Whenever the Berkshire Hathaway annual report goes public, it’s read over by financial analysts with a fine toothed comb. It makes sense. Many of those reading the report hope they can find some insight that can give them an edge in their own investing. The funny thing is, you really don’t have to look very hard to find the important investing advice that Buffett believes most people should follow. This is because he puts it out there for everyone to see as bright as day. The question is, will most people follow it?
Buffett’s Advice: Index Fund and Short Term Government Bonds
As part of the 49th Berkshire Hathaway annual report that came out earlier this month, Warren Buffett wrote that he has given instructions to his wife on what she should do with the money she inherits when he dies. One might think that the instruction might get quite complicated since she’ll be inheriting money from one of the richest men in the world. The truth is that the advice is actually quite simple. Warren Buffet want his wife to invest 90% of her inheritance into a low-cost S&P 500 index tracker. He also advised that she should invest the remaining 10% into short-term government bonds. That’s it. Nothing fancy, but still sound financial advice.
Studies have shown time and again that there are few fund managers who are able to outperform the S&P 500 over extended periods of time. With the knowledge that the vast majority of active fund managers will return less money than an S&P 500 index tracker fund while charging more in fees, the advice is really nothing more than common sense. This is the way that Buffett believes most people should invest. It’s how one of the best investors in the world wants his own wife to invest when he’s gone.
The problem for many with this advice is that it’s rather boring. There isn’t much excitement day to day when 90% of your money is in index funds with the other 10% in government bonds. It lacks any type of sexiness, at least in the short term. What it lacks in excitement today will be paid back during retirement when the amount of money in the retirement fund should create a great deal of excitement.
Does Buffett Practice What He Preaches?
No. He doesn’t.
The reality is that Buffett’s trading behavior and his public pronouncements don’t always match. While Buffett openly preaches buy and hold, his trading behavior has been far more diverse. During his early career, Buffett used arbitrage techniques, short-term trading, liquidations, rather than investing in index funds or using the buy and hold techniques that he became famous for with companies like Coca-Cola. In the latter stages of his career he was able to diversify his portfolio using fixed income arbitrage, currencies, commodity plays, and other techniques.
If you want more details on this, get a copy of James Altucher’s book: Trade Like Warren Buffett. The book walks you through the strategies that Warren Buffett uses to make money trading the equity and debt markets. Altucher’s book is probably also the most accurate and comprehensive work on Buffett’s trading career that you are likely to find anywhere. You should definitely give it a thorough read if you are serious about understanding how Buffett really made money.

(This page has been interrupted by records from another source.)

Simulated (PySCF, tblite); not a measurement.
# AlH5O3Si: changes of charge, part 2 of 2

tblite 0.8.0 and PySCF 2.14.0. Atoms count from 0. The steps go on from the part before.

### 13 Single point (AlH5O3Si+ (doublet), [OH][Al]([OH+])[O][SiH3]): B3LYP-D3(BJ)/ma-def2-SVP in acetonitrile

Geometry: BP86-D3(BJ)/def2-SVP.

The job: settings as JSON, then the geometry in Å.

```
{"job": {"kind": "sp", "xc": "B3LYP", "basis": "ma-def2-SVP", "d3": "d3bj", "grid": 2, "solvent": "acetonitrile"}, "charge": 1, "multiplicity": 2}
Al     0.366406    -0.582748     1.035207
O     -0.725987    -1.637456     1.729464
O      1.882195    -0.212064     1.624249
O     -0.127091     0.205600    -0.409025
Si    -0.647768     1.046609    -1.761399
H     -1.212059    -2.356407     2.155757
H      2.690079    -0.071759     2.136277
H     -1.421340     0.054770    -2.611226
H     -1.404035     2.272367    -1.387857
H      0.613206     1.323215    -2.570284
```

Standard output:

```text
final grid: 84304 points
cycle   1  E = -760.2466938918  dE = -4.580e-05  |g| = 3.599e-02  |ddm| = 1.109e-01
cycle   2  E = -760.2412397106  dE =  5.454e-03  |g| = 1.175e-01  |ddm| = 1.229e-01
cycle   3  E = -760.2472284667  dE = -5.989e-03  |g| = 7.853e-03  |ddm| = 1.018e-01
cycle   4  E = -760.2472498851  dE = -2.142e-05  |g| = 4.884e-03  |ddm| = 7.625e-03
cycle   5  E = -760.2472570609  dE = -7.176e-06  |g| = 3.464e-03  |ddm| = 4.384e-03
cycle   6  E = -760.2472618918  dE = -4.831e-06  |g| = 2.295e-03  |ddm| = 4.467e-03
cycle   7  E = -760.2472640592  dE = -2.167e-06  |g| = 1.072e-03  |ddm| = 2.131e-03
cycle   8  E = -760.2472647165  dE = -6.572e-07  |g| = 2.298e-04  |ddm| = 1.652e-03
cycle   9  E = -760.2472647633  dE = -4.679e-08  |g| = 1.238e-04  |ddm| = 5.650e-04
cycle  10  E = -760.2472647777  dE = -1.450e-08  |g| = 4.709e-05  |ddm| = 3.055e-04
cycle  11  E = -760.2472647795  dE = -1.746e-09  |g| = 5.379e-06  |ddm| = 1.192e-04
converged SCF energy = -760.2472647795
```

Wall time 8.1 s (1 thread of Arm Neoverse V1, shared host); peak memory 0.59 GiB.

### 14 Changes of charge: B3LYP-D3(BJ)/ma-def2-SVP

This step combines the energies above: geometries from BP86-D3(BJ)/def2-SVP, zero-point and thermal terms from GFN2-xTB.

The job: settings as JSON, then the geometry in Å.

Second, Buffett definitely didn’t get rich from following his own boring advice. Most of his career has been wrapped up in buying and owning cash rich companies – not holding index fund shares. If you want a detailed blueprint on how he did it, consider getting a copy of The Snowball: Warren Buffett and the Business of Life. It is an authoritative and comprehensive review of Buffett’s career – loaded with lessons for the average investor. Both books work well together to give you an excellent overview of what Buffett did to make his business successful.